Universalis

Should the Catholic Church employ more professional laypersons?

One of the issues brought up in a previous post was that the Catholic Church should attract more professionals by offering them a higher pay. I would like to address this issue, as suggested by Chris, by bringing it up in a separate post.

FIRSTLY, the Catholic Church does employ a good number of people already, some with years (or decades) of experience in their field, often a very specific field, such as in pastoral care. Many of the people employed in the Catholic Church have a job scope that is specific towards the Catholic Church's needs, and there are very few people who meet those qualifications, regardless of their job experience in the secular world.

For example, if the diocese is looking for a highly qualified catechist, it would not offer an attractive pay even if its applicants are former teachers and lecturers of many years of experience, simply because while their experience in the secular world is of some use, they lack the specificity required in that particular job.

It is more than a mere job switch, it is closer to a career switch, since the aim, regardless of the job, tends to be quite different. As such, why should the Church pay a professional an attractive pay, if his profession is not exactly what the Church is looking for? Using the example of catechist, only one who has been trained in the specific field of catechism deserves such a pay.

SECONDLY, I certainly do believe that the majority of Church employees are already receiving a reasonable pay. If not, how would they be able to survive this long in such a job? Furthermore, how many Church employees have left their job solely because they are not being paid enough? None that I know of. Can anyone give a figure?

In the secular world, it would seem that many people never seem satisfied with their pay. People often leave their job for another because of a higher pay.

Some questions raised on this issue are:

- Is working in the Church just another job?
- How much does one consider a reasonable pay?
- Could one do with a lower pay by cutting down on unnecessary forms of expenditure, for example?

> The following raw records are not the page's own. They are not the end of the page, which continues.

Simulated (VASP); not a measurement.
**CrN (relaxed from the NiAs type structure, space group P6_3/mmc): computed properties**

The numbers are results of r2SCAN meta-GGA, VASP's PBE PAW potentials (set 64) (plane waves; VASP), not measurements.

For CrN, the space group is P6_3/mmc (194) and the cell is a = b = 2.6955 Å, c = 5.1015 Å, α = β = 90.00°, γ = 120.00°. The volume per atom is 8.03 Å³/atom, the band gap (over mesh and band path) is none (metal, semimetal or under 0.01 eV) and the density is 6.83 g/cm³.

If insufficient pay really is the issue that makes working in the Church unattractive to some people, then I would say the reason for wanting to work in the Church is somewhat questionable. After all, what Church employees are paid is already reasonable, as shown in their length of employment. What may be a reasonable pay to some may be too low for others, but this is a subjective matter. Church employees have and still show that the Church does provide for them reasonably well.

THIRDLY and perhaps most importantly, a professional layperson is more valuable to the Church by being a Christian where he is in the professional world, than by being working in the Church. The laity is the front line of the Church in the world. If he is indeed a professional and good at what he does, then he will definitely do more good out there than working in the Church.

In an ideal situation, positions within the Catholic Church should be filled up by religious and priests. These minister to the laity, who in turn carry out the work of evangelisation. But we are not in an ideal situation, and we have far too few religious and priests, hence the need to hire laity to fill up roles that should rightfully be filled by the religious and priests.

The professionals, by virtue of their capabilities, belong in the secular world where they do the Church the most good there. This is, after all, the mission of the laity.

IN SUMMARY, the points are:

1. Lack of specificity in profession does not justify an attractive pay.

2. Using a higher pay to attract better workers raises the question of motive of working in the Church.

3. The mission of the laity is to be a Christian in the world. Professionals, by virtue of their capability, do the most good for the Church in the secular world.

What are your thoughts on this?

3 comments:

Nick Teo said...

What I think the question to ask is, what are the needs of this church. Are there any needs which the church can identify.

Once there is a demand, then we will look for the supply. Apparently, the church and authorities refuses to acknowledge the needs of the church. Or rather I suspect is the over-reliance and abuse of the religious people to do everything that is directly or remotely linked to the church.

If I were to give one single suggestion for the church, is to have a proper college to provide adequate competence, and accept the fact that part-time can never be as useful as full-time.

I disagree that once people see full-time people around and they will stop serving. Look around at all the so-called charities, the volunteers work hand in hand with the full-timers. With adequate rules and regulations around, everyone will be able to co-exist.

No one is saying that the religous will be replaced, in fact we need them around to provide spiritual guidance. And in fact, with full-timers around, these spiritual leaders will be able to finally do the only thing no lay person can do, provide spiritual advices.

Daniel said...

Ah yes, that is a good question: What are the needs of the Church? You didn't seem to mention very many.

Let's take a look at your one suggestion. Can you expand on your suggestion? Why is there a need for a Catholic college? How much does it cost to build one, and is that economically feasible? How will it be run? How does a Catholic college serve the nation? This are just some questions that come to mind. Feel free to elaborate on your suggestion.

Regarding what you disagree about, I have no clue what or who you are disagreeing with. Can you please explain?

Lastly, I disagree that religious are the only ones capable of providing spiritual advice. Take for example, the Life Direction Team, which is made up of both religious and laypeople who offer spiritual companionship and direct individual silent retreats.

ChrisYeo said...

Hi Nick,

I don't think that Daniel's questions have been adequately answered. The answer is still somewhat ambivalent: Should the Catholic church here hire lay workers? What are the specific needs of the church? What are the roles that are needed? Why are professional laypersons necessary?